A new capital adequacy framework to ensure firms are more resilient to market risks:
- The market conditions have been extremely challenging for all suppliers since autumn 2021. While this has been an unprecedented crisis, it has exposed that suppliers have too often had insufficient capital to manage the business of supply, and business models have been overly reliant on customer credit balances for working capital. We consider that the amount of working capital needed to run a supply business should be much higher than we have seen in recent years across the market.
- For new entrants, this means that we do expect investment up front and on an ongoing basis. For those already in the market, businesses should start planning now for the fact that Ofgem will require more capital in businesses. We are developing proposals at pace to define how this should work in practice. We intend to publish a consultation on capital adequacy requirements in the spring.
Other measures to support financial resilience:
- Given we are reviewing licence conditions, we have temporarily paused assessment of applications for new supply licences. In October 2021, we temporarily paused assessment of applications for new supply licences, by extending the reasonable period of assessment, initially to a period of six months, subject to review. In December 2021, we confirmed that we had extended this temporary pause by a further three months (i.e. to nine months in total), and that if a supply licence application is not processed within the period set (or extended) it will not be automatically deemed authorised.
- Our intent is not to discourage well-financed new entrants, new business models, innovation or risk taking, but to reduce potential harm to energy consumers. In particular, we want to ensure that if suppliers do fail, the resulting costs to consumers are minimal, even in instances of high or volatile energy prices. These proposed reforms will strengthen risk management in the sector: protecting the interests of consumers, providing greater certainty for investors, and strengthening the resilience of the sector.
- Alongside this, to enable domestic suppliers to better manage risks created by current wholesale market volatility, which could lead to higher costs for consumers in the event of further significant supplier exits from the market, we have introduced two temporary measures, which we believe are in consumers’ interests. These are:
- A requirement for suppliers to make all tariffs available to new and existing customers; and
- A requirement, where certain conditions are met, for suppliers to pay a Market Stabilisation Charge when acquiring new customers.

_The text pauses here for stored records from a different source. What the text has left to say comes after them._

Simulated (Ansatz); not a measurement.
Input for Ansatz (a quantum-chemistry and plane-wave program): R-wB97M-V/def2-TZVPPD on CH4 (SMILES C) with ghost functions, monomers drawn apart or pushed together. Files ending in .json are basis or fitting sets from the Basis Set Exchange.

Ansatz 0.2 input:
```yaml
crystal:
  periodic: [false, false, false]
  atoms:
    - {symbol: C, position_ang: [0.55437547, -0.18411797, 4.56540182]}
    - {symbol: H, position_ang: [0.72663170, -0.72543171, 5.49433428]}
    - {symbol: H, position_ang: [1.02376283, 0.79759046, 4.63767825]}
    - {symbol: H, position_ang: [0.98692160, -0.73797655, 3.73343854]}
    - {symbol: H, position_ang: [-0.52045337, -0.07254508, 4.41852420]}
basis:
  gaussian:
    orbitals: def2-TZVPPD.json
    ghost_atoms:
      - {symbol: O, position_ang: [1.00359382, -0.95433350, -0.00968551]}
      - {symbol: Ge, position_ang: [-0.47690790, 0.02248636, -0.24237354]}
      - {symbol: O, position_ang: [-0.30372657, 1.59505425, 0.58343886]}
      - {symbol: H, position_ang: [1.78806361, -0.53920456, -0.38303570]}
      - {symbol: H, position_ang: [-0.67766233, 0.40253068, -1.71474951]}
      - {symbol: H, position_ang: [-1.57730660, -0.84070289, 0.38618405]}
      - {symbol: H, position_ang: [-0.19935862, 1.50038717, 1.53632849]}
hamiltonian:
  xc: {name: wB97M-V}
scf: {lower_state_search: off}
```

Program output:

- These measures will come into effect on 14 April 2022 on a temporary basis, to address the risks to consumers in the short term from ongoing wholesale market volatility.
Adapting the price cap for volatile markets:
- The current price cap methodology, while protecting consumers from price spikes, exposes suppliers to risks that are hard to manage at times of high energy price volatility. If not tackled, these are likely to lead to higher costs for consumers.
- As a result, from 1 April 2022, Ofgem has introduced a price cap reopener, which enables Ofgem – in exceptional circumstances only – to change the price cap outside of the 6-month periodic updates. The circumstances in which the reopener could be used must be:
- Rare: a rare event in either nature or scale, the consequence of which was not wholly included in the calculation of the current cap.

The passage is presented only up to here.